With this function defined, we can use it to plot a heat-map for a dataset. Here let’s look at the total US population by age and year:

from altair import load_dataset
data = load_dataset('population')

heatmap(data, row='age', column='year', color='sum(people)')

Apparent in the data is the post-World-War-II “Baby Boom”, seen in the diagonal stripe at the top-right.

Grouped Regression Plots

Altair doesn’t include any built-in statistical modeling functionality, but it’s fairly straightforward to create an Altair-style syntax that adds this. Here we will extend the Chart object and add a method which will produce a grouped regression plot using Altair’s syntax:

from copy import deepcopy
import numpy as np
import pandas as pd
import altair


def linear_regression(x, y):
    """Return the linear regression of x & y evaluated at x"""
    p = np.polyfit(x, y, 1)
    return np.polyval(p, x)


class RegressionChart(altair.Chart):
    @staticmethod
    def _add_regression_column(group, regression_func, x, y, yfit):
        group[yfit] = regression_func(group[x], group[y])
        return group

    def regression_plot(self, func=linear_regression):
        if not isinstance(self.data, pd.DataFrame):
            raise ValueError("data must be a DataFrame")

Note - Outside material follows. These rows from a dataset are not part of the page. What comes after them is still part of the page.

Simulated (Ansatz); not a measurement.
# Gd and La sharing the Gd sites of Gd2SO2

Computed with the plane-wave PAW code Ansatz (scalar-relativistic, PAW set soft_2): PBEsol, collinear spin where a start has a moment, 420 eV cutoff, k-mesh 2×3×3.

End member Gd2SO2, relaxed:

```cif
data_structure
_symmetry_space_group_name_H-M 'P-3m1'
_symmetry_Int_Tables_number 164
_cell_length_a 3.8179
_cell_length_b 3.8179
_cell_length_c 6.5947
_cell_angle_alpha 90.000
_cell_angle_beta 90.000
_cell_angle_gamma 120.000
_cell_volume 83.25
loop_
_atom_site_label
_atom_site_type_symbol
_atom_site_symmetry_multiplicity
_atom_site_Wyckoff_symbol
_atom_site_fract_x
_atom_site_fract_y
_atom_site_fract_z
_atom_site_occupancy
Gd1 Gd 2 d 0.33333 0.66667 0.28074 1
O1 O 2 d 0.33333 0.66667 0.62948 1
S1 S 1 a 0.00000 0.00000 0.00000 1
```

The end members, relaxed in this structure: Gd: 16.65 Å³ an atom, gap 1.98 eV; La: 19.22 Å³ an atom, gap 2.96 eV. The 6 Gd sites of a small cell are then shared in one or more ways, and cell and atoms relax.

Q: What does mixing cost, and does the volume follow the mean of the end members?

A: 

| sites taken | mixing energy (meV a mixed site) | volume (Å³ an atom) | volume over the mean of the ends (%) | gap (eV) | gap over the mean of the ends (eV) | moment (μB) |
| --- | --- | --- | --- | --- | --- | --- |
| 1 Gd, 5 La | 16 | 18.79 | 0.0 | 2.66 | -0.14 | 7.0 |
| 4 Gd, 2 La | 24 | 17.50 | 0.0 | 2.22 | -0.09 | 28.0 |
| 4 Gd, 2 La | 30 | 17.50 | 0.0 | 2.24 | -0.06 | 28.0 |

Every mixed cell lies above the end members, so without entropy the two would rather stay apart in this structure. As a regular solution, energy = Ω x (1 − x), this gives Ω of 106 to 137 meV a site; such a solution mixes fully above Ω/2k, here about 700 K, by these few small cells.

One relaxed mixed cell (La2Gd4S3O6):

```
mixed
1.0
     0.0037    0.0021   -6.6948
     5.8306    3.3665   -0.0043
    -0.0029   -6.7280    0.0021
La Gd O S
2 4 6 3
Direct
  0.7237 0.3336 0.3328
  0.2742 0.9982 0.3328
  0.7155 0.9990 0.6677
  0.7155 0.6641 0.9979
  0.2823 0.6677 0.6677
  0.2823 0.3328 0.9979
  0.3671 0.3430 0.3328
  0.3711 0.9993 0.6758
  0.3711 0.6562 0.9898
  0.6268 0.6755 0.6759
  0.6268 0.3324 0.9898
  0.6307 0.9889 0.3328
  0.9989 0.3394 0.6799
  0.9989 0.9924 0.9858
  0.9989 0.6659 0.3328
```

        # we need a points layer and a lines layer
        points = self.mark_point()
        lines = deepcopy(self).mark_line()

        # confirm that none of the encodings are binned
        encoding = points.encoding.to_dict()
        if any(enc.get('bin', False) for enc in encoding.values()):
            raise ValueError("regress() cannot handle binned variables")

        # find variables that define groups
        group_cols = [enc['field'] for key, enc in encoding.items()
                      if key not in ['x', 'y']]
        x = encoding['x']['field']
        y = encoding['y']['field']
        yfit = y + '_fit'
        lines.encode(y=yfit)

        # perform the regression within each group
        if group_cols:
            groups = self.data.groupby(group_cols)
            data = groups.apply(self._add_regression_column,
                                regression_func=func,
                                x=x, y=y, yfit=yfit)
        else:
            data = self._add_regression_column(self.data.copy(),
                                               regression_func=func,
                                               x='x', y='y', yfit='y_fit')

        return altair.LayeredChart(data).set_layers(points, lines)

Now let’s create some data: we’ll create three groups of data, each drawn from a different model:

def make_data(N, rseed=42):
    rng = np.random.RandomState(rseed)
    x = 100 * rng.rand(N)
    group = rng.randint(0, 3, N)
    y = (group - 2) * x + (10 + 0.2 * x) * rng.randn(N)
    return pd.DataFrame({'x': x, 'y': y, 'group': group})

data = make_data(100)

If we do a regression plot over only x and y, a single line is shown for the entire dataset:

RegressionChart(data).encode(
    x='x',
    y='y',
).regression_plot()

If we specify another encoding, multiple regressions are added:

RegressionChart(data).encode(
    x='x',
    y='y',
    color='group:N',
).regression_plot()

In a similar manner, Altair’s API could be easily extended to easily create a wide variety of domain-specific visualizations.